Holding Company Buys Control of Investment Bank for $2.8 Billion

Leucadia National Corporation, a holding company, will buy New York investment bank Jefferies Group Inc. for $2.8 billion in stock, the firms announced on Nov. 12.

Leucadia already owns a 28.6 percent stake in Jefferies. The target company’s shareholders will receive .81 of a Leucadia share for each Jefferies share. Following the transaction, former Jefferies shareholders will have a 35.3 percent stake in Leucadia.

Under the terms of the agreement, Jefferies CEO and chairman Richard Handler will become CEO of Leucadia, while the conglomerate’s current chairman and CEO, Ian Cumming, will retire but remain a director. Leucadia’s president, Joseph Steinberg, will become chairman of Leucadia’s board of directors.

Jefferies will be Leucadia’s largest business following the deal’s closure, which is expected to occur in the first quarter of 2013.

Weil, Gotshal & Manges represents Leucadia in the transaction, while Leucadia’s board of directors tapped Proskauer Rose. Morgan, Lewis & Bockius is advising Jefferies, while Wachtell, Lipton, Rosen & Katz represents the Jefferies board’s transaction committee.

Weil’s team is led by New York mergers and acquisitions partners Andrea Bernstein and Matthew Gilroy. Tax partners Mark Hoenig and Chayim Neubort, both in New York, are also working on the deal, along with M&A associates James Lurie, Allison Donovan and Michael Ray in New York and tax associate Mark Dundon in Dallas.

The Proskauer team in New York advising Leucadia’s board of directors is led by restructuring chair Martin Bienenstock and M&A partners Lorenzo Borgogni and Arnold Jacobs. Other lawyers on the deal include employee benefits partner Andrea Rattner; tax partners Stuart Rosow and Martin Hamilton; litigation associate Michael Richter; and corporate associates Mina Farbood, Yoon Suk Choo and Daniel Forman.

Covington & Burling partner Jack Bodner in New York is representing UBS in its role as financial adviser to Leucadia’s board.

The Morgan Lewis team representing Jefferies is led by business and finance partners R. Alec Dawson, Sharyl Orr and Robert Robison, all in New York. Other New York lawyers advising on the deal are business and finance partners Stephen Farrell and Richard Petretti and associates Sarah Grimm, Anna Tomczyk, Eleanor Tai, Eric Tajcher and Shawmir Naeem; antitrust partner Harry Robins; employee benefits partner Gary Rothstein; tax partners Kenneth Kail and Richard Zarin; and investment management partner Robert Mendelson. Securities partner David Sirignano is assisting from Washington.

Jefferies general counsel Michael Sharp is serving as in-house counsel.

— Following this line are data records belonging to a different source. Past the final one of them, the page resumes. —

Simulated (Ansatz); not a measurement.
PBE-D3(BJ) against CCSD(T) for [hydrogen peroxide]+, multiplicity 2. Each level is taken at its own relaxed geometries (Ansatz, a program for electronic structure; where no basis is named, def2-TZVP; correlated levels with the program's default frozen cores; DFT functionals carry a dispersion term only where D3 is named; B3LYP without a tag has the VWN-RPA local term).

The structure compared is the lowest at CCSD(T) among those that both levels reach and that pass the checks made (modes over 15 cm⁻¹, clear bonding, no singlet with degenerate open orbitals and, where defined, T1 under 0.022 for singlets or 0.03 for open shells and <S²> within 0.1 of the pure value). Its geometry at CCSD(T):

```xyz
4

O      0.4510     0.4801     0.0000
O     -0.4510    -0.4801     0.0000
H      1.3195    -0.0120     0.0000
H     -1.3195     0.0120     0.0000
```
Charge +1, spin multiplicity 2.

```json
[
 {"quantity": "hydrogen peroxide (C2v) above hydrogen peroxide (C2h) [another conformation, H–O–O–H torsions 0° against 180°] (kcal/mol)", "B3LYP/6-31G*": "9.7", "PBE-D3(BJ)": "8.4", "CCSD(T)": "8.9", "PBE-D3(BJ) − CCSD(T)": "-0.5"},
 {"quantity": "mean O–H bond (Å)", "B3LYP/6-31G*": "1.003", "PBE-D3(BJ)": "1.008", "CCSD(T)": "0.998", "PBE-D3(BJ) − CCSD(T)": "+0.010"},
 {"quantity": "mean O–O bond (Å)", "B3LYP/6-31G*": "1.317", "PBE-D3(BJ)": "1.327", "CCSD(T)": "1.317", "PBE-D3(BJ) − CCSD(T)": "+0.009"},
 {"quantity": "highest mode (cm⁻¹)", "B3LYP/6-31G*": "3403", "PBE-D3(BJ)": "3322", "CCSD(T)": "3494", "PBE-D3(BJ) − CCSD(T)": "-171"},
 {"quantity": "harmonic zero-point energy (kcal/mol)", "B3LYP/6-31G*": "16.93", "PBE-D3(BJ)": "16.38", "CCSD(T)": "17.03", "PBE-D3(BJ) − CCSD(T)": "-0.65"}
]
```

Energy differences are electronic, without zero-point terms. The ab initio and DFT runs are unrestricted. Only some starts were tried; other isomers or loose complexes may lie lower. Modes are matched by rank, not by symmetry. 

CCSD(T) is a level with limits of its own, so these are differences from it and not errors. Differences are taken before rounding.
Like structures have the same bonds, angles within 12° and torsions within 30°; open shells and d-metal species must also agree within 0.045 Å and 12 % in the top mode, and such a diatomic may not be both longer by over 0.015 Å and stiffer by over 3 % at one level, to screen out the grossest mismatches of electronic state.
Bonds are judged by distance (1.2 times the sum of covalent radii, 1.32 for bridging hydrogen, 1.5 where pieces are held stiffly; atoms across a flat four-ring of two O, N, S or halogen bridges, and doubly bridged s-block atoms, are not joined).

Wachtell’s team is led by corporate partners Edward Herlihy and David Shapiro, along with executive compensation and benefits partner Jeannemarie O’Brien and tax partners Jodi Schwartz and Joshua Holmes, all in New York.

A team from Cleary Gottlieb Steen & Hamilton is advising Citigroup Global Markets in its role as financial advisor to the Jefferies transaction committee. Corporate partner Victor Lewkow and associate James Langston, both in New York, are working on the deal.

$2.9 Billion Buys Rights to Calvin Klein Brands

Fashion company PVH Corporation will buy Warnaco Group, a New York apparel firm, for $2.9 billion in a cash-and-stock deal that will bring various divisions of Calvin Klein under one corporate roof.

PVH bought the Calvin Klein brand in 2002, though Warnaco retained control over licensing rights for the brand’s jeans and underwear. The most recent deal brings Warnaco into a stable of fashion brands that includes Van Heusen and Tommy Hilfiger. The deal is expected to save PVH $100 million annually within three years, PVH said.

Warnaco shareholders will receive $51.75 in cash and .1822 PVH shares for each share they hold in Warnaco. The acquisition will leave Warnaco shareholders with a combined 10 percent stake in the expanded company.

The merger has been approved by both companies’ boards of directors but is still subject to approvals by regulators and Warnaco shareholders. PVH said it expects the deal to close early next year.

A Wachtell, Lipton, Rosen & Katz team advised PVH, while Warnaco turned to Skadden, Arps, Slate, Meagher & Flom.

Wachtell’s team is led by corporate partners Andrew Nussbaum and Gregory Ostling in New York. Other lawyers on the deal are executive compensation and benefits partner Michael Segal and associate D. Miishe Addy; corporate associates Justin Rosenberg and Daniella Genet; restructuring and finance partner Eric Rosof and associate Gregory Pessin; tax partner Jodi Schwartz and associate Michael Sabbah; and antitrust partner Ilene Knable Gotts and associate Franco Castelli, all in New York.

PVH general counsel Mark Fischer advised in-house.

Kirkland & Ellis corporate partners Stephen Fraidin and William Sorabella represent the Peter J. Solomon Company in its role as PVH’s financial adviser.

Skadden’s Alan Myers and Peter Serating, both M&A partners in New York, served as outside counsel to Warnaco in the deal.

Warnaco’s general counsel is Jay Dubiner.

Weil, Gotshal & Manges represented J.P. Morgan in its role as financial advisor to Warnaco. Corporate chair Michael Aiello advised J.P. Morgan along with associates Frank Martire and Paul Carbonelli.